Tag: cooking

Cassava Gnocchi

About 1.5 cups of mashed cassava

1 cup cassava flour and 2 tsp salt

 

 

 

Mix together and add enough vegetable stock to make a dough — it rolled out very nicely, cut into nuggets and smooshed with a fork.

The gnocci was boiled for about three minutes in salted water then fried in olive oil to crisp up. They were really gelatinous after boiling. I think it would have been better to sit and dry before frying.

Pizza – AIP Style

The idea was to make a pizza-like meal without any wheat, tomatoes, or refined sugar. This crust didn’t work so well, and the sauce is more of a barbecue sauce than a tomato paste.

The dough was the Paleo Baking Flour from Bob’s Mill — recipe from the back of the bag. I added some ground flax seed. It was something, but didn’t hold up as a pizza crust.

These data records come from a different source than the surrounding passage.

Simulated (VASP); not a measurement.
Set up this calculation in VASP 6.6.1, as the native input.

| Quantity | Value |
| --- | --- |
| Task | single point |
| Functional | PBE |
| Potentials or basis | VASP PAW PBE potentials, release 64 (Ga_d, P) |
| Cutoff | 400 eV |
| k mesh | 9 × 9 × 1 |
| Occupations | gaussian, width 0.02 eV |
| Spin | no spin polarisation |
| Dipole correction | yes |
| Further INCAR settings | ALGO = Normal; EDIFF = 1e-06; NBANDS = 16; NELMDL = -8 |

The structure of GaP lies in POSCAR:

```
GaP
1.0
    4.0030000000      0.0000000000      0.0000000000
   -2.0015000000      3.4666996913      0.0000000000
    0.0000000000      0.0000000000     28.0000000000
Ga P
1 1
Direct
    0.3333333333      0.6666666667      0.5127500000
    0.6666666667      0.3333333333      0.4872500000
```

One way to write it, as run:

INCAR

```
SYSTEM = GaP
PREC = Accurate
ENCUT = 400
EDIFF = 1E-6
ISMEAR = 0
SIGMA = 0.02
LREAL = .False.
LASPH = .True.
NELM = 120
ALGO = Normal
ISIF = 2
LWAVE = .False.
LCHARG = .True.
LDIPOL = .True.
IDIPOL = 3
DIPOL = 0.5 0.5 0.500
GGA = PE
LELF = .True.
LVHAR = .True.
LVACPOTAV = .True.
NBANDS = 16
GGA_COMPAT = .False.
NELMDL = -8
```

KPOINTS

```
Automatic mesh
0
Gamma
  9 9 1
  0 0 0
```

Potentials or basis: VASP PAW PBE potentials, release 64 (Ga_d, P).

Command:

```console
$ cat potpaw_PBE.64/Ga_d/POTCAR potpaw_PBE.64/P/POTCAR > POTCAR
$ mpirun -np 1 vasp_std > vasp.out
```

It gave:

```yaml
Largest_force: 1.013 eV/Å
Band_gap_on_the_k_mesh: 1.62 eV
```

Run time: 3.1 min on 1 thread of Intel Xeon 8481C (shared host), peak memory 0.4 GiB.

Sauce was a “banana ketchup”

  • 2 cups mashed ripe banana
  • 1 Tbsp olive oil
  • 1 large onion, chopped
  • 3 cloves garlic, minced
  • 1 tsp ginger, minced
  • 1/2 c apple cider vinegar
  • 1/2 cup maple syrup
  • 2 Tbsp coconut aminos
  • 1/2 ground tumeric
  • 1/2 tsp salt
  • up to 1/2 cup water

Heat olive oil in a pan, add onion, garlic, and ginger and saute until onions are translucent. Add mashed banana and stir. Mix in remaining ingredients except water. Cool over low heat for at least 15 minutes. Remove from heat and allow to cool. Blend in a food processor until a smooth puree forms.

Fresh “sausage” – cube pork, sprinkle with salt and fennel seeds. Allow to sit for at least 15 minutes. Grind, saute until cooked.

Topped the dough with sauce, fresh sausage, and cheese (still working on a good AIP cheese replacement!). It was good, but not pizza.

 

Pasta – AIP Style

Sauteed one medium onion, a handful of baby carrots (mostly for color), and steamed cauliflower. Pureed all in a blender with ~1 tsp tumeric, salt, 1 Tbsp of nutritional yeast, and garlic (next time, roast the garlic … this just tasted like raw garlic!).

This created a sauce for the pasta

Cooked garbanzo bean pasta and added the sauce. Stirred and served.

So it kinda looks like noodles and cheese … but it doesn’t taste anything like mac and cheese.

Iced Green Tea

I got some Sencha green tea that’s supposed to be very healthy for us, but steeping yielded heavy tannin taste. Using cooler hot water helped, but it still wasn’t something I’d look forward to drinking every day. So I tried cold extraction – a half gallon of cold water and about 1/4 cup of green tea in a large mason jar, set in the fridge for at least 12 hours. It’s quite good – light, refreshing, and there’s absolutely flavor there.